The plan at issue provided sickness, accident, life, and disability insurance benefits for employees of various non-profit agencies. The plan was somewhat unusual as its trust agreement effectively rendered fiduciary status to all of the participating agencies by providing that the agencies would administer the plan and that the plan’s trustees would act pursuant to the agencies’ direction. This is atypical of most multiemployer plans which do not generally render fiduciary status to participating employers.
Like most multiemployer plans, the plan required the participating agencies to make monthly contributions and provided that if any agency failed to do so, then upon the expiration of a 30-day grace period, the agency’s employees would cease to be covered by the plan. In the early 1990s, two of the defendant agencies had failed to keep up with their contribution obligations. However, the plan’s trustees permitted the agencies to continue their participation based on nothing more than a promise that the agencies would repay what they owed when they could.
In 1992, the plaintiff agency withdrew from the plan and requested the return of those plan reserves that were attributable to its past contributions. The plan’s trustees refused to refund this amount and, in 1993, the plaintiff agency commenced a class action to recover these amounts, which would be paid to its employees.
Over the next several years, the plan’s trustees depleted the plan’s reserves, including by writing off the amounts owed by the defendant agencies. In 2000, the plaintiff agency received a judgment against the plan, which, including attorneys’ fees, was in excess of $800,000. The plan left more than $700,000 of the judgment unsatisfied.
As a result of the plan’s inability to satisfy the prior judgment, the plaintiff agency filed suit against the defendant agencies alleging that they had breached their fiduciary duties by: (1) diverting the plaintiff agency’s reserves to pay the plan’s claims and expenses; (2) failing to ensure that contributions were adequate to fund the plan; and (3) failing to collect overdue contributions. The district court ruled in favor of the plaintiff agency on the latter two of these counts. The Second Circuit affirmed over objections that the plaintiff agency lacked standing and that the claims were untimely.

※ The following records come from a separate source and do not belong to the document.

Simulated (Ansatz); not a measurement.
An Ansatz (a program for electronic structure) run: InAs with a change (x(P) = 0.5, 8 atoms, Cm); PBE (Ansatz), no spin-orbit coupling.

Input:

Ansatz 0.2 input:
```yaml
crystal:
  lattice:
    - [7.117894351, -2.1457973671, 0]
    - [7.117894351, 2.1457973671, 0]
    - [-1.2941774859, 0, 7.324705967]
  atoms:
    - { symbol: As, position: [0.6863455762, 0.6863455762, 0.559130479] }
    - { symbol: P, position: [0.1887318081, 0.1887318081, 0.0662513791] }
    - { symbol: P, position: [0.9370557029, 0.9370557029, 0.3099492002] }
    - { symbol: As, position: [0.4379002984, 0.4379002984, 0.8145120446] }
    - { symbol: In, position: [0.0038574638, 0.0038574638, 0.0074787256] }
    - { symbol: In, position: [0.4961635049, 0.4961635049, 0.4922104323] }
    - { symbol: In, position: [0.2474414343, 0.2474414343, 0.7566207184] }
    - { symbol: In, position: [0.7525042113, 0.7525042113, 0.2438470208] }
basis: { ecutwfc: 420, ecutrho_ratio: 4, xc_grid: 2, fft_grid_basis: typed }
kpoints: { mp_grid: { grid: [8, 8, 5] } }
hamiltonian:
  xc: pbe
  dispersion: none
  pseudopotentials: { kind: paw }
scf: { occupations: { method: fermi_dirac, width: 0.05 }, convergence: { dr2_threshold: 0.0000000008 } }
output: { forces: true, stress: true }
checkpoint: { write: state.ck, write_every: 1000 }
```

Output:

Of particular interest is the Second Circuit’s findings regarding standing. ERISA § 502(a)(2) provides standing to “a participant, beneficiary or fiduciary” to seek relief to recover amounts owed to a plan for a breach of fiduciary duty. There were two challenges raised with respect to the plaintiff agency’s standing.
First, the defendants argued that the plaintiff agency’s claims were not on behalf of the plan because its goal was only to have money paid to the plan so that it could be used to be paid to the plaintiff agency in satisfaction of the prior judgment. The court rejected this argument, finding that the plaintiff agency’s claim was that the plan’s trustees should have collected enough money to keep the plan solvent so that it could pay its expenses and that, as a result, it was “of no moment that recovery inuring to the Plan may ultimately benefit particular participants.”
Second, the plaintiff agency’s ability to bring this action was also challenged because it certainly was not a participant or beneficiary, and it had ceased to be a fiduciary since it withdrew from the plan in 1992. Thus, the plaintiff agency was no longer strictly within the category of those with standing to bring an action under ERISA § 502(a)(2). Nevertheless, the court held that the plaintiff agency had standing as a fiduciary because it “had a continuing interest in protecting the Plan assets,” so that it could have those assets refunded to it. The court distinguished its prior decision in Chemung Canal Trust Co. v. Sovran Bank/Maryland, 939 F.2d 12 (2d Cir. 1991), in which it held that a former fiduciary lacked standing because it no longer had an interest in protecting a plan. Because the court held that the plaintiff agency did still have such an interest, it maintained standing as a fiduciary.
The Second Circuit’s holdings regarding standing are likely to be the most significant from this decision. The court’s decision increases the possibility that a plaintiff may simply use a plan as a front to obtain benefits or other amounts claimed to be owed by a plan if the plan is unable to satisfy that payment. The decision provides that a claim for breach of fiduciary duty is brought on behalf of the plan even if the plan is required to immediately turn around and pay out any amounts recovered. Perhaps more importantly, the decision seemingly expands the category of persons who can bring an action for breach of fiduciary duty to include a former fiduciary, at least so long as the former fiduciary can show that it maintains an interest in protecting the plan.
The case is L.I. Head Start Child Development Services, Inc. v. Economic Opportunity Commission of Nassau County, Inc., Case No. 12-2082-cv (2d Cir. Mar. 13, 2013).